Open chwang1991 opened 5 years ago
Thanks for opening this! Sorry I don't have a more helpful update, but I just wanted to say that I'm looking into this, and I do think there's a bug here. I'm making some regression tests using the Iris dataset, with a single label-encoded target column, so I'll probably ask you to try to reproduce some of my results when I'm further along in the bug hunt.
In the meantime, have you tried adjusting the do_predict_proba
kwarg of your Environment
? Are you expecting log_loss
to be called with a single column of label-encoded predictions, or four columns of class probabilities? Because I believe the former won't work, as log_loss
automatically assumes a 1-dimensional y_pred
to be binary...
Like I said, I need to investigate some more, but I'd really appreciate you commenting any of your findings here!
Edit: Thanks for looking for related issues, as well!
Thanks for your quick reply!
Sure I tried setting do_predict_proba=True
but it didn't help. Seems that it refused to accept multi-column predicts for some reason.
I have to say log_loss
is a bit special 'cause it requires (n_samples,n_classes)
y_pred, while other examples you tested before, I guess, forced the input y_pred
to be 1 column.
Here is the code I used to test:
import numpy as np
import pandas as pd
from sklearn.datasets import make_classification
from sklearn.ensemble import RandomForestClassifier
from sklearn import metrics
from hyperparameter_hunter import Environment, CVExperiment, BayesianOptPro
# make a toy dataset
x,y = make_classification(n_samples=1000,n_classes=4,n_informative=10)
train_df = pd.DataFrame(x, columns=range(x.shape[1]))
train_df["y"] = y
'''
TEST 1
metrics=["log_loss"]
do_predict_proba=False
ValueError: y_true and y_pred contain different number of classes 4, 2.
Please provide the true labels explicitly through the labels argument. Classes found in y_true: [0 1 2 3]
'''
env1 = Environment(
train_dataset=train_df,
results_path="HyperparameterHunterAssets",
target_column="y",
metrics=["log_loss"],
do_predict_proba=False,
cv_type="StratifiedKFold",
cv_params=dict(n_splits=5, random_state=32),
verbose=1,
)
'''
TEST 2
metrics=dict(logloss=lambda y_true, y_pred: metrics.log_loss(y_true, y_pred, labels=[0,1,2,3]))
do_predict_proba=False
ValueError: The number of classes in labels is different from that in y_pred.

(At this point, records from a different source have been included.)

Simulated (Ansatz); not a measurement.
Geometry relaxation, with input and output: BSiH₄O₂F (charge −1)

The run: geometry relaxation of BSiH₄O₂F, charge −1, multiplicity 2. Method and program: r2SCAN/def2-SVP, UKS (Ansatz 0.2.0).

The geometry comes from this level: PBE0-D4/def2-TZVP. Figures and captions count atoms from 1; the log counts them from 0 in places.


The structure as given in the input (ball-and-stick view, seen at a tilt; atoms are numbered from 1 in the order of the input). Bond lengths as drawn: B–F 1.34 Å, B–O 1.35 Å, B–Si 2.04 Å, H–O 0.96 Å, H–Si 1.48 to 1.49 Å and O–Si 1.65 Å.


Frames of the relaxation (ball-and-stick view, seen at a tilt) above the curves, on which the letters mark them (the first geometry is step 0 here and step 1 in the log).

Classes found in labels: [0 1 2 3]
'''
env2 = Environment(
train_dataset=train_df,
results_path="HyperparameterHunterAssets",
target_column="y",
metrics=dict(logloss=lambda y_true, y_pred: metrics.log_loss(y_true, y_pred, labels=[0,1,2,3])),
do_predict_proba=False,
cv_type="StratifiedKFold",
cv_params=dict(n_splits=5, random_state=32),
verbose=1,
)
'''
TEST 3
metrics=["log_loss"]
do_predict_proba=True
ValueError: Wrong number of items passed 4, placement implies 1
'''
env3 = Environment(
train_dataset=train_df,
results_path="HyperparameterHunterAssets",
target_column="y",
metrics=["log_loss"],
do_predict_proba=True,
cv_type="StratifiedKFold",
cv_params=dict(n_splits=5, random_state=32),
verbose=1,
)
'''
TEST 4
metrics=dict(logloss=lambda y_true, y_pred: metrics.log_loss(y_true, y_pred, labels=[0,1,2,3]))
do_predict_proba=True
ValueError: Wrong number of items passed 4, placement implies 1
'''
env4 = Environment(
train_dataset=train_df,
results_path="HyperparameterHunterAssets",
target_column="y",
metrics=dict(logloss=lambda y_true, y_pred: metrics.log_loss(y_true, y_pred, labels=[0,1,2,3])),
do_predict_proba=True,
cv_type="StratifiedKFold",
cv_params=dict(n_splits=5, random_state=32),
verbose=1,
)
experiment = CVExperiment(
model_initializer=RandomForestClassifier,
model_init_params=dict(n_estimators=10),
)
@chwang1991,
Thanks for posting your sample code! It's very helpful! Sorry for the delay, but I've been busy with other things lately. I'm looking at this issue again today, and I have to agree with you log_loss
does seem rather weird. Although I may just be thinking that because I haven't done too much experimentation with other metrics.
Do you know of any other metrics that behave similarly or might cause other problems?
Also, do you think that another Environment
kwarg might be necessary to clear up behavior in situations like this? do_predict_proba
seems like half of the solution... But I'm thinking we need one kwarg to declare how predictions should be passed to metrics, then a second to declare how predictions should be saved in a situation like this. I'd love to hear your thoughts!
@HunterMcGushion
Sorry for my late reply, bit busy these days...
I think there are only two metrics that accept multi-column predicted probabilities: log_loss
and hinge_loss
. I think do_predict_proba
is enough, as you already indicated in the document:
If True, it will call models.Model.model.predict_proba(), and the values in all columns will be used as the actual prediction values
I know in most cases there is no need to take proba
into consideration, even logloss
is mostly applied as loss function rather than metric, but in my recent case I have to evaluate how much "confidence" the model has in the results so I can improve it.
Hi HunterMcGushion,
I am doing a multi-classification task and I wanna set
sklearn.metrics.log_loss
as the experiment metric, but I have a trouble:See, the target has 4 labels, 0 to 3. When I run the code above, it triggers a value error:
If I set
labels
for logloss metric,metrics=dict(logloss=lambda y_true, y_pred: metrics.log_loss(y_true, y_pred, labels=[0,1,2,3]))
, it throws out another error:ValueError: The number of classes in labels is different from that in y_pred.
I checked the examples and previous issues like #90, and I wonder have you tested logloss for multiclass task?